Keywords: Giacomo Leopardi, Intellectual, Enlightenment, Power
Gianfranco Borrelli, Desire, Contentment, Discontentment: Leopardi as Interpreter of Machiavelli
Giacomo Leopardi was a careful and original reader of Machiavelli, with whom he maintained a continuous intellectual dialogue—though marked by evolving interpretations and uses of his teachings. From his youthful reflections on Italian independence, imbued with a patriotic fervor inspired precisely by the Florentine thinker, to the disillusionment of his mature years regarding the conservatism and stagnation of Italian society, Leopardi’s perspective shifted notably. This disillusionment led him to coin the famous expression “machiavellismo di società” (“societal Machiavellianism”)—not to criticize Machiavelli himself, but rather to condemn the selfish insularity of Italians and their rejection of any form of public ethics.
Keywords: Giacomo Leopardi, Niccolò Machiavelli, Ethics, Conservatism
Gennaro Maria Barbuto, Leopardi and Guicciardini
As evidenced by the catalog of his personal library, Leopardi was familiar with The History of Italy and the Ricordi by Francesco Guicciardini, of whom he was a careful reader and whom he praised as a historian in his Pensieri. Leopardi shared with Guicciardini a critical stance toward political science, instrumental rationality, and the use of statistics as a means of understanding human society and its complex dynamics. For Leopardi, Guicciardini was above all a political psychologist—a deep explorer of the human soul, of the passions and emotions that underlie both individual and collective action.
Keywords: Giacomo Leopardi, Francesco Guicciardini, Collectiv Action, Political Realism
Fabiana Cacciapuoti, The Idea of the Common Good: Leopardi Between Machiavelli and Hobbes
In Leopardi’s political thought, the concept of the “common good” holds a central place. He worked on this idea from 1820 through his mature years. Leopardi regarded it as a defining feature of the ancient world, which embraced it within a natural order in which illusions—real and innate to the human soul—were fully realized. In the modern context, however, due to a progressive “civilization” process that increasingly distorts human nature—driven by the imbalance between reason and nature and leading ultimately to the destruction of illusions—the idea of the “common good” tends in turn to dissolve and occupy an ever more marginal role in the realm of collective politics.
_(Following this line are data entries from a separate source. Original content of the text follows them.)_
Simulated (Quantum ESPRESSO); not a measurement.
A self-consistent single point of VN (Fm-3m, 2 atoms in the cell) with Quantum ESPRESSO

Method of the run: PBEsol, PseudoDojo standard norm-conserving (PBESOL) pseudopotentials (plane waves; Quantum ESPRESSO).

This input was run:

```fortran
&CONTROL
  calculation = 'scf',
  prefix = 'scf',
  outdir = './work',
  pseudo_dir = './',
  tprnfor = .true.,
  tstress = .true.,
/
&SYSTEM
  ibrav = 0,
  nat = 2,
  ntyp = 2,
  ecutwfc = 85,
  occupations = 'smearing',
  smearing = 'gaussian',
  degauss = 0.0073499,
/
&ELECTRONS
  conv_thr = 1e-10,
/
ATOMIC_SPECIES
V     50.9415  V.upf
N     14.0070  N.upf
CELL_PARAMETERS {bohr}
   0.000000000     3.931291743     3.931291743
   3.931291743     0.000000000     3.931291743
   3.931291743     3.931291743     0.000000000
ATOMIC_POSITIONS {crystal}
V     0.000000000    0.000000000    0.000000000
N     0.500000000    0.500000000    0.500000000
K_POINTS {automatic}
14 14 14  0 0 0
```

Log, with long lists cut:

Keywords: Giacomo Leopardi, Common Good, Civilization, Human Nature
Giovanni Scarpato, Notes on Leopardi and the Political Cultures of the Restoration: Reactionary Catholicism
A notable aspect of Leopardi’s political reflections—carried out with the typical tone of a moralist and lacking systematic structure—lies in his critiques of the writers associated with reactionary or authoritarian Catholicism (such as Lamennais, Bonald, and de Maistre). These critiques are particularly developed in the pages of the Zibaldone. Leopardi focused primarily on the role these authors assigned to religion as the foundation of society and politics, a role he viewed with critical distance.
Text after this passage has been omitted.